Mr Bates vs the Post Office documents the ongoing scandal between the British Post Office and their subpostmasters. First the title is far from sexy. I am not sure how the makers of this television series could have spiced up the title because this part 4 part series is far more absorbing than the title suggest. Perhaps this is deliberate given that this is about real people involved in real work using the tools common to the modern business workplace. The horror is real because the problem is so familiar — who hasn’t become frustrated with malfunctioning computer software and helplines that give no help.
Bates (Toby Jones) is a subpostmaster in Wales who runs into trouble when he is unable to balance his books with the Post Office’s computer’s software. Instead of signing off on the incorrect data, Bates refuses to sign off and refuses to make up the difference as his Post Office contract requires. The Post Office ends his contract letting him think that the is the only one to be having this trouble. It is only later that he finds out that he is one of many subpostmaster’s having a similar problem.

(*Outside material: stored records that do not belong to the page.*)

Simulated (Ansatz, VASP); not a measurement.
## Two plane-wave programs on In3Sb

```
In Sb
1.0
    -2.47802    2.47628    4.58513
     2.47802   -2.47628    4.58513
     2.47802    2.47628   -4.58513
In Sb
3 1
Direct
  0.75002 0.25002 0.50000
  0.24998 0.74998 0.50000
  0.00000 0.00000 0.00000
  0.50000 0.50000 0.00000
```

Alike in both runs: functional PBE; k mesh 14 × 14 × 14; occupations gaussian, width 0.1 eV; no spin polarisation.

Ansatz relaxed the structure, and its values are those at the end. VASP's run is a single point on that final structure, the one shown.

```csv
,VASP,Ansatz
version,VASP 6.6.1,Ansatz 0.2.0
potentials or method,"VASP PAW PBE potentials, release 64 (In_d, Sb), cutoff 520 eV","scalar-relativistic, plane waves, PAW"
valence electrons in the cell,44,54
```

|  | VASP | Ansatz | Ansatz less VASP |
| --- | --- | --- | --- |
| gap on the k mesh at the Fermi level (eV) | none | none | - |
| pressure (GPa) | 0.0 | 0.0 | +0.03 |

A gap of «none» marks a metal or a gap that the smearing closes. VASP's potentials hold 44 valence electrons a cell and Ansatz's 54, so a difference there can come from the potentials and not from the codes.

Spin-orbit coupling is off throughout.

Once he learns that other subpostmasters are having the same problem, he tries to right this wrong. Initially believing that all the Post Office needed was data to prove his case but after hearing numerous stories of the Post Office management bringing to trial his fellow subpostmasters does he realized that something more nefarious is going on — the deliberate destruction of Post Office workers in order to protect the reputation and the profits of the Post office. Thus begins his twenty year (and it is still ongoing) struggle for justice.
It is hard to believe that a story about malfunctioning software, indifferent and arrogant business managers could be so engrossing but it is. I binged watched 3 of 4 episodes in one night and I would have watched the 4th on that same night if it had been possible instead I had to wait a week for the last episode. It is a highly relatable series. The horrors are horrors of the every day man and woman. Loosing everything to fight a huge corporation who have the resources to grind a person down until they will admit to anything to make the whole thing go away.
The Post Office management are the perfect bureaucratic villains. Sighting rules and contracts as reasons for their ruthless handling of the subpostmasters and spouting technobabble when people question their computer systems. Whenever any one of them says “our system is robust,” you know that they haven’t a clue about the problems with their system. They are reading from a script from their legal department. They surrendered their humanity for bonuses and prestige and cling mechanically to a confidence in Fujitsu’s Horizon software long after the problems with the system are evident. It would be almost tragic if they had not been so arrogant.
Which brings us to the Fujitsu’s Horizon computer system. Like HAL in Stanley Kubrick’s 2001, every time the camera hones in on the Horizon hardware I got a sense of doom. It seems innocent enough but the blinking lights, the menacing cold machine is trouble but I can’t quite explain why. But it can’t be wrong, right? It is a machine. A machine that mindlessly pours out incorrect data that makes no sense to the human beings looking at it and offering no explanation on how it got it but requiring that the users have complete obedience to the information it created. Because Horizon is a robust system. How can anyone argue with that?
This is an odd television story where the story trumps everything else. Everything is done well (Acting, Production) but if there was an actor reading the script in front of an empty canvass, I would have found the story compelling because it is highlighting a problem we see on a much smaller scale in our own lives. How human beings get caught in a tangle of false confidence in infallible technology and unthinking bureaucracy. The show is horrible because you can imagine yourself getting caught up in such a tangle and believable because we see these problems every day. This is must see television.